Until mid-July, swimming had been a contentious subject in our home. My boys were later than most to even tolerate the pool. I’m guessing it had more to do with not being able to see so great without their glasses more than anything else. I handled their general dislike of the pool by avoiding it like the plague. Maybe not the best plan to have them overcome their fear but it was a heck of a lot easier than tantrums, tears and general mayhem. That’s all changed now. The boys’ swim instructor quickly learned to use their fiercely competitive natures against them. In a week they were proficient swimmers. By the end of their four weeks of lessons they were very good swimmers. If she wanted to work on a skill, say big arms for instance, all she had to say was, “Let’s count to see who gets the most.” Big arm strokes would fly about as if their very lives depended on it. It was highly entertaining to watch.
I am forever grateful that now my boys can swim and actually love the pool. The only problem is now that they are comfortable, well, they are more like themselves in the water. This means they are loud, competitive and displace water at high velocities. Their replication of a Phelps/Lochte showdown is particularly splash inducing and I fear for any toddlers-in-floaties that may be in their respective ‘lanes’. I apologize in advance if we run into you at the pool. If you see us coming and quiet is what you want, you may want to consider going to the library instead.

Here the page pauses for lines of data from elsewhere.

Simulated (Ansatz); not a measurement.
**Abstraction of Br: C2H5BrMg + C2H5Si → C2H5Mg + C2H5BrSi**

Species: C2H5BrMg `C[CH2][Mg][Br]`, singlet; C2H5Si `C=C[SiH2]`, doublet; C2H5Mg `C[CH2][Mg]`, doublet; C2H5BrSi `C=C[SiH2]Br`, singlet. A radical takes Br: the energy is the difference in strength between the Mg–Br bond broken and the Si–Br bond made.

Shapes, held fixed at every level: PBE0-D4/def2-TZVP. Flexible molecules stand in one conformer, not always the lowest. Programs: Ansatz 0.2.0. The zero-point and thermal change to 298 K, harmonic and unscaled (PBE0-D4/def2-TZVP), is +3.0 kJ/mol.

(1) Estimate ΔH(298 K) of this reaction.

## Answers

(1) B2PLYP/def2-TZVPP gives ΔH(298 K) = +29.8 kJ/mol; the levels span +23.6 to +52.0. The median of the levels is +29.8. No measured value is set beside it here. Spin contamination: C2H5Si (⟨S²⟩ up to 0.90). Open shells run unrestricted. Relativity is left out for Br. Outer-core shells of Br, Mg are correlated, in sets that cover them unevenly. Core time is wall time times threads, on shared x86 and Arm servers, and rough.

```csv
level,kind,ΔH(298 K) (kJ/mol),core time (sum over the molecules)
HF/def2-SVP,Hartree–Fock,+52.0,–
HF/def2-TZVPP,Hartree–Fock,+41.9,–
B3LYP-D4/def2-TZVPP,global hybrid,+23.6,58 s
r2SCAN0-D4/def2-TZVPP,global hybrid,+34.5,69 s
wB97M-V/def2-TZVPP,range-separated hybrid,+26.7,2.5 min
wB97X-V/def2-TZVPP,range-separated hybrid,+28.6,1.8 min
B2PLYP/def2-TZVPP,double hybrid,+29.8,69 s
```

I am truly rejoicing in your swimming milestones–we made somewhat lesser gains, but gains nevertheless, with my “late swimmer” of eight years this summer. I cannot tell you what a relief it was, but it sounds as if I don’t need to. A sensitive lad, we like to say that he is going through Man-o-pause. I’m figuring that he will grow out of the weeping and stomping when he hits adolescence and other endearing behaviors prevail. Please don’t send your quiet-seeking pool friends to the library if we are there. . .
Thank you! All I know is that as soon as we have something figured out, another challenge falls in our lap. At least now I realize everything is temporary and that is comforting.